The elephant in the room is the viability and sustainability of blockchain technology. Cryptocurrency mining, for instance, requires specialized rigs that consume electricity. In certain estimates, at the time of writing, the bitcoin network’s energy consumption came in at 41 globally if it was a country. This means the bitcoin blockchain consumes more energy than Switzerland and Czech Republic.
Most of the energy consumption is related to mining. The security and integrity assurance come from cryptographic primitives that combine with the restriction related to the block’s structure (number of leading zeros for the generated hash). This is articulated as the proof of work. The difficulty associated with the evidence of work increases over time based on the consensus framework of the network. This impacts only the public blockchain, as private blockchains can function with low proof of work requirement.

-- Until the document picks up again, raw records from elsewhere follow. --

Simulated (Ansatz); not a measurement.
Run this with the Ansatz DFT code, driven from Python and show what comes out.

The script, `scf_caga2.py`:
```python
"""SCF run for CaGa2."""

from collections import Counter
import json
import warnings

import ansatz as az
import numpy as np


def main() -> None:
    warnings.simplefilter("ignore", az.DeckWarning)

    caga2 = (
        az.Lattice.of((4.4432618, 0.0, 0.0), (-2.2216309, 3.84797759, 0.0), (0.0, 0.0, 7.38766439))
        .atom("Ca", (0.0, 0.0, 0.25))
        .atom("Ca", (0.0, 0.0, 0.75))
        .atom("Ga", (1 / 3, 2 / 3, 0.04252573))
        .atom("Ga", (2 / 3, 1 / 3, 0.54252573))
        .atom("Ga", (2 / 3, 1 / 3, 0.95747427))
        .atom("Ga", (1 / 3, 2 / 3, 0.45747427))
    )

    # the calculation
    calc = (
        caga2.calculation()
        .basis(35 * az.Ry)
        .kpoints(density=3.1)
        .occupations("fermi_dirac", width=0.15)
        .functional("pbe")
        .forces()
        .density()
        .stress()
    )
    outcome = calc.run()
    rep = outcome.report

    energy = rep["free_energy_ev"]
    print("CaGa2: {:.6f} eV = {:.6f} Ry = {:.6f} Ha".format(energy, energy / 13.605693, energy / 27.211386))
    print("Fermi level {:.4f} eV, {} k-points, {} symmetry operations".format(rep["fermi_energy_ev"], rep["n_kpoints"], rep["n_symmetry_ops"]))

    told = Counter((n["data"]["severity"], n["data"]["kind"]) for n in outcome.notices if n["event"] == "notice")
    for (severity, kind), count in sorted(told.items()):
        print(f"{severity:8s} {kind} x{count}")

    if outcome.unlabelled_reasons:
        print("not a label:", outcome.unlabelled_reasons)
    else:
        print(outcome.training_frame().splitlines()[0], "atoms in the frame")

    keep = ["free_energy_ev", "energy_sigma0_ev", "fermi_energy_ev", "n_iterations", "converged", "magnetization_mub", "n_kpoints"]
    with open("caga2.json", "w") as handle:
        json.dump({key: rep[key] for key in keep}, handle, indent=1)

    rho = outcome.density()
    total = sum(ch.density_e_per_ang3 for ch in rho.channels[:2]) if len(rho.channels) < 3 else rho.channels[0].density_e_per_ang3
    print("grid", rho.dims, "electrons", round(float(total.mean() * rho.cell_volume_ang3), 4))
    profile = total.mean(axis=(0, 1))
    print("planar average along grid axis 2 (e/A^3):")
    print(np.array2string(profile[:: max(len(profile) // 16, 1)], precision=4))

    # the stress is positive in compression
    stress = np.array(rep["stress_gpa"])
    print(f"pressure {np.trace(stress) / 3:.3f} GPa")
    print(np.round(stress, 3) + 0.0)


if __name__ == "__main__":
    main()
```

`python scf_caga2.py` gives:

There are potentially three paths forward. The first is to keep the difficulty level for the block generation constant. Unfortunately, this might not resolve the energy consumption problem. Why? Generating the block to be appended to the blockchain is not a linear search problem; it is more like a lottery. You might get it in a first hash generation or might not get it even after millions of hash generations.
The second options floated around is increasing the computational power. It is correct that the computational power increase of Graphical Processing Units (GPUs) have grown faster than Moore’s Law. Furthermore, an argument can be made, and it has some weight in its rationality, that the improved GPUs will consume less energy than their previous versions. This is true, and it might in the future be used as a potential path to reduce the energy requirements of the blockchain network. However, it is still an open-ended question, and we do not have a solution to this problem now. In the future, faster and energy-efficient GPUs might solve the energy cost problem.
The third option is that potentially new algorithms can be devised that might generate the desired blocks quickly. Similar to the hardware design and improvement options, this option is not possible today. Again what lies in the future might be different than what we are expecting or predicting today.
A question may come to readers mind: why do I have to concern myself with the energy cost? Miners make money if the price of mining is less than their expenses including energy cost. So, from an economic point of view, they will be part of the blockchain network where they can make more money. If mining becomes costly, miners might leave the blockchain network. Furthermore, these costs translate back to any service that is going to be reliant on the blockchain network. As discussed before, to push information on to blockchain, the organization has to pay GAS charges. Lower the GAS charges, and it will be less attractive to the miners. By contrast, raising the GAS charges might make it potentially impractical for the respective service to rely on blockchain technology.
It’s important to keep in mind that the previously listed figures of energy consumption were only for the bitcoin network. A futuristic and exciting idea for many in the technology sector is the capability for all services, whether online or offline, to move to the blockchain. This idea requires enormous energy resources, and the cost of these resources usage has to be incurred by someone, probably the service provider. To discern whether blockchain is hype or revolutionary technology, the answer to this does not lie in the technological constructs and what it can and cannot do. Instead it lies in basic economics, that is to say, figuring out whether deploying a service on blockchain make economic sense or not. In this article, we did not discuss in detail the impact of blockchain technology on the environment due to their substantial energy requirements which is related but out of scope topic for this article.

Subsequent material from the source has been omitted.